On a tangential note, I learned something new and thought that a few other folks might find this of interest: In the screenshots, we see a file with the name "Licence", which to my American eye looked like a typo. On further investigation I found out that "In British English, Canadian English, Irish English, Australian English, and New Zealand English the noun is spelt licence and the verb is license."[0]

[0] https://en.wiktionary.org/wiki/licence



Indeed.

To address your first point. If we can't even question the most basic of our tooling then we'll just inhabit a stasis that may be just a local optimum.

To address your second point. The way I think these licence/license words should go is - think of advice/advise. The verb's got the 's', the noun's got the 'c'. Am I wasting my time in actually caring about shit like that? Probably. But that's how I'm wired.


Also practice/practise - a doctor's practice / practise the piano.

I don't think it's a waste of time, but language is fluid. Sometimes it changes very rapidly and sometimes slowly, but it's never static. Since the US uses a single spelling for both (and most of the world defaults to using US English) my guess is that the distinction will vanish eventually.

I'm slowly learning not to care about these distinctions when it comes to English, as long as the meaning is clear. The closer you look, the fuzzier language becomes - even in the UK or US alone, there are vast differences in the way it's used.


… and advice/advise and prophecy/prophesy. For some reason, only the latter has kept the difference in spelling between the noun and the verb in American English.


I'm not sure about ls. As for this tool all it seems to add is git status, but it's not working for me for some reason (not sure why) so I can't comment on the usefulness of this.

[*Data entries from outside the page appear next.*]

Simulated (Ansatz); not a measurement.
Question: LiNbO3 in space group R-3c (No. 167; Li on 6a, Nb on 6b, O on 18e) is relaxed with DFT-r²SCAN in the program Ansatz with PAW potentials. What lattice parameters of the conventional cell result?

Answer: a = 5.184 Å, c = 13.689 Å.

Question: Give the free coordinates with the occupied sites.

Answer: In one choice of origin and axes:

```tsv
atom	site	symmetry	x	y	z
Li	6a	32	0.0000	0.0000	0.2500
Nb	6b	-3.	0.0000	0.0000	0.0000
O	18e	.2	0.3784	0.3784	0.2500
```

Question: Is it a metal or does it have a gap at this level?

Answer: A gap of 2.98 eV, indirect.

I do think some other coreutils could be replaced. cp for example, doesn't give you a progress bar so if you are copying a very large file it could take 2 minutes or 2 hours. I suppose you could create a wrapper for cp that repeatedly ls-es the destination directory to give you a progress of the copy.


This has dropped off the frontpage, so I feel better about going off-topic: but you can use rsync instead of cp if you want a progress bar!


Ah yes, I always forget that rsync does basically everything!


Would also be nice if the cp replacement (optionally) checks for available storage space before copying files.